Hong Kong police arrest six for selling ‘seditious’ book at lunar new year fair

Police officers put boxes containing seized materials into a truck
Police officers load boxes containing seized materials into a truck after raiding a stall in Mong Kok, Hong Kong. Photograph: Vernon Yuen/NurPhoto/Rex/Shutterstock

Police in Hong Kong have raided a lunar new year shopping fair and arrested six people for selling a “seditious” book related to the 2019 anti-government protests in a move critics say has spread “terror” just days before the celebrations.

National security officers accused three men and three women, aged between 18 and 62, of producing and publishing “a seditious book about a series of riots that occurred in Hong Kong from June 2019 to February 2020”, and selling it in a lunar new year stall in a shopping centre in Mong Kok, a bustling shopping district.

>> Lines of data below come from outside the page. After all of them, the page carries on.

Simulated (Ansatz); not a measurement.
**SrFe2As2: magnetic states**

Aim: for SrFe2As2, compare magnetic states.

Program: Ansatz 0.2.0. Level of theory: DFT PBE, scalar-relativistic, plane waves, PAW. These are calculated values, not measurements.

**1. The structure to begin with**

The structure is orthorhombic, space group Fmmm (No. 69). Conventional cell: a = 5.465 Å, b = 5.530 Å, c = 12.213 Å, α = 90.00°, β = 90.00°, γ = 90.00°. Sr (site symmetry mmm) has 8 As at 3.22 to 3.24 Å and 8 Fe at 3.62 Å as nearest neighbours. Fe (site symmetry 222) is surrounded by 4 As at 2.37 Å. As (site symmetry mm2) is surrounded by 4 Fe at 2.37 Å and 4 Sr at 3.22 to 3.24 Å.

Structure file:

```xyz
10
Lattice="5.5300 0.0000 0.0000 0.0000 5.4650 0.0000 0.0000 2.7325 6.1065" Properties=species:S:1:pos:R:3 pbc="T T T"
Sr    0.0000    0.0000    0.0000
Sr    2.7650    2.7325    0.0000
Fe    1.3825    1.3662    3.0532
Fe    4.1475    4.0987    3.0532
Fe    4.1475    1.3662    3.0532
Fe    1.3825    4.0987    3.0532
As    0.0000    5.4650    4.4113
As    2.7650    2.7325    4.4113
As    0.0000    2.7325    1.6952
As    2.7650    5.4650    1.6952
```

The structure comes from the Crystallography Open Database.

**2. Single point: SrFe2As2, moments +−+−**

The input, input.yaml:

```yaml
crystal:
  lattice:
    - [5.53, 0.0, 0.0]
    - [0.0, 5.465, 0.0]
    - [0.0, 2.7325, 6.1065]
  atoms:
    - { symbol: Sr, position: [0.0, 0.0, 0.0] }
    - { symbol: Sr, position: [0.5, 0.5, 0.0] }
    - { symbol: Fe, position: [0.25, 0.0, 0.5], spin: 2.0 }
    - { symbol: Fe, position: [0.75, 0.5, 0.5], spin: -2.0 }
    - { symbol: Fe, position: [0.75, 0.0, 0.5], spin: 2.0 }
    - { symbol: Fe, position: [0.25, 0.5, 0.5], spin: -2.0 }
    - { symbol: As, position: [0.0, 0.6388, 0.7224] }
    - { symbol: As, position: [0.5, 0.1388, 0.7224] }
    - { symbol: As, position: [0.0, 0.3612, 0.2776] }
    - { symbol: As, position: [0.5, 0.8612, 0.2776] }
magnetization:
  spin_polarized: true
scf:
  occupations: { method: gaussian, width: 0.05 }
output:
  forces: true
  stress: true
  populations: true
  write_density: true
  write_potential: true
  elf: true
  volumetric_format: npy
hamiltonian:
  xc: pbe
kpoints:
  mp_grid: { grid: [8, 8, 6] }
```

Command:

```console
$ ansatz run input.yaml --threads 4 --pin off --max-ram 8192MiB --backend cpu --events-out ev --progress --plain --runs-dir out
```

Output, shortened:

Police said they were “members of an anti-government organisation” and held them in custody on suspicion of engaging in “acts with seditious intention”. Alan Keung, the founder of the independent news outlet Free HK Media, was among those arrested, local media reported.

Police said they seized 43 copies of the book and other “seditious” items in a raid on the stall, homes and a printing shop on Tuesday evening. The police said the book advocated “Hong Kong independence” and “incited others to overthrow the central [Chinese] and Hong Kong governments”.

The 400-page volume of photographs and text chronicles the 2019 protests and its cover is a picture of a police standoff with protesters in which a flag emblazoned with the now banned slogan “Liberate Hong Kong, revolution of our times” is visible. The group, which operated the online Shame on You Grocery Store, was also accused of selling items that “glorified violence” and carried anti-government motifs, the newspaper Ming Pao reported.

The lunar new year market, which opened in December and was expected to operate throughout the holiday until late January, was organised by two small pro-democracy groups, Dare Media and Be Water Alliance.

Before the national security law was implemented in June 2020, pro-democracy politicians and civil groups ran stalls in popular public new year markets and sold political satire-themed souvenirs and calligraphy to raise funds. But dozens of key members of the pro-democracy groups have since been arrested or fled abroad and scores of civil groups disbanded under the national security law.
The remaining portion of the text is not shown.